We are currently in the evaluation-stage of hardware development for our new image processing hardware, testing different CPU architectures - with one possible candidate beeingFreescale LS2xxx chips. Because (integer) SIMD throughput with hand-crafted assembly is a crucial factor for the workload we typically see, we've tried to benchmark the Cortex-A57 in order to measure the peak throughput.
The Cortex-A57 Optimization Guide states that most integer instructions operating on 128-bit vector data can be dual-issued (Page 24, integer basic F0/F1, logical F0/F1, execution throughput 2).
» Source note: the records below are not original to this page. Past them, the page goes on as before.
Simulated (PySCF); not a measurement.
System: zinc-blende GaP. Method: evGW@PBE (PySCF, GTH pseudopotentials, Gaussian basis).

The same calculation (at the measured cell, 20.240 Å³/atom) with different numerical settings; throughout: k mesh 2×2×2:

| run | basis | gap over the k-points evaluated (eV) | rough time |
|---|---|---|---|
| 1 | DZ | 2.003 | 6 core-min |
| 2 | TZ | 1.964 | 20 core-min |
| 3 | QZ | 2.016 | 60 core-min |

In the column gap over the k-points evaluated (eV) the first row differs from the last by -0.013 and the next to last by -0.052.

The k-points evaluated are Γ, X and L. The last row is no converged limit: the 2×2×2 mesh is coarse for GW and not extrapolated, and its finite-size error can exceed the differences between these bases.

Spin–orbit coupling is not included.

However with our internal (synthetic) benchmarks, throughput seems to be limited to exactly 1 128-bit neon integer instruction, even when there is plenty of instruction parallelism available (the benchmark was written with the intention to test whether 128-bit neon instructions can be dual-issued, so this is something we took care). When mixing 50% 128-bit with 50% 64-bit instructions, we were able to achieve 1.25 instructions per clock.
The benchmark is neon/asimd only, does not measure load/stores and does not mix/match asimd with conventional instructions.
Are there special measures which have to be taken in order to get dual-issue throughput when using 128-bit ASIMD/Neon instructions?
Thank you in advance, Clemens